What to do to avoid car cloning
• When buying a second-hand car, use established dealers or make sure you visit a private seller’s own home. Never do the deal in laybys or car parks.
• If a car is being sold at well below its true market value, be very suspicious.
• Make sure you compare the Vehicle Identification Number (VIN) with the V5C logbook and other supporting documentation.
• Never share any pictures of your V5C logbook online, and don’t give out the 11 or 12-digit Document Reference Number contained on the V5C.
• If you receive a parking or speeding ticket – or any other penalty notice – and you believe that your car has been cloned, contact the issuing authority, the police and the DVLA at once, and document everything you tell them in writing.
GROUSEY’S FOOTWELL FINDS
Lanarkshire idle anger
Can’t remember where, but about a year ago I read South Lanarkshire Council plan to fine drivers who leave their engine running. The council was planning some sort of anti-idle campaign. Does any reader know if they actually got as far as implementing the campaign, and did it succeed in its goals? A good number of cars have a stop-start facility installed. (I find them annoying). Stop at the traffic lights and the engine switches off, hit the gas pedal and the engine starts up again. I’m sure it can’t do an engine much good over a long period, but there it is. Anyhow, I’d like to hear of the ‘Idle Anger’ campaign surely aimed at those sitting a long time. Did it happen?
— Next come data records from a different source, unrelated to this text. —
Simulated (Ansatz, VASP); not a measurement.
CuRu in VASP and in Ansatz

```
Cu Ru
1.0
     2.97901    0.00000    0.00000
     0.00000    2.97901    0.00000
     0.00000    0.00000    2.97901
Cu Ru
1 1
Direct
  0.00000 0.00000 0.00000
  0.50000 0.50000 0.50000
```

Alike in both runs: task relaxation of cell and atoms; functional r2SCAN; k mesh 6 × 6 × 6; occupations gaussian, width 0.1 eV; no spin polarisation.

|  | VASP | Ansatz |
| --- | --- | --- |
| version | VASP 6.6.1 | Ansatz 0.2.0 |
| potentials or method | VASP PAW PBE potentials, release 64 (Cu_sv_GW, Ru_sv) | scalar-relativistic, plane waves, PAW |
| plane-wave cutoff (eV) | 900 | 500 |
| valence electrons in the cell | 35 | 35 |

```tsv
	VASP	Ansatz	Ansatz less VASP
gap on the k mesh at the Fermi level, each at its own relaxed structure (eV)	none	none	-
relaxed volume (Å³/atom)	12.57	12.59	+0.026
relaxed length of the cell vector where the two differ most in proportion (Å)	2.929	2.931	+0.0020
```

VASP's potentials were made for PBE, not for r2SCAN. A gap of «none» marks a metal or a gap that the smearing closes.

Thin rubber cables, two laid in parallel about two feet apart, are appearing across our city roads, courtesy of our Highways Departments. I assume they are counting traffic numbers in a given street at a given point, but are they checking speed levels? They aren’t “computer” cables in the conventional sense, they are traffic sensors. They use two so that they know what kind of vehicle it is, based upon the time difference between when the wheel crosses which sensor. The cables are hollow tubes that use the air pressure within them, compressed by a passing car tyre, to record the wheel passing over them. They can tell the direction by which is contacted first. I’ve got into my head they are also sneaky speed calculators, there for volume and speedsters. Correct?
Self-drive robotic vehicles
So far, I remain to be convinced of the benefits of self-driving cars. Reverse parking by AI computer might be a boon to those with back or neck pain who find it difficult to look behind them as easily as an owl might, or are spatially challenged, but experiments to have cars drive down a motorway while we are asleep (I exaggerate only a little), creep me out. The joy of driving a car is taking command, making split second decisions, all good to keep the intellect in trim. We are sitting, sedentary, but the windscreen is an interactive television screen in which you must participate. If you have an accident in one, who is to blame, the computer or the driver? Others are struck by the same dilemma, the growth of AI intelligence. Moral Crumple Zones: Cautionary Tales in Human-Robot Interaction, is a fascinating academic paper by Madeleine Clare Elish, an anthropologist who works at the Data & Society institute in New York. If you’ve time, Google it and have a glance. Meanwhile, I’ll drive, thanks.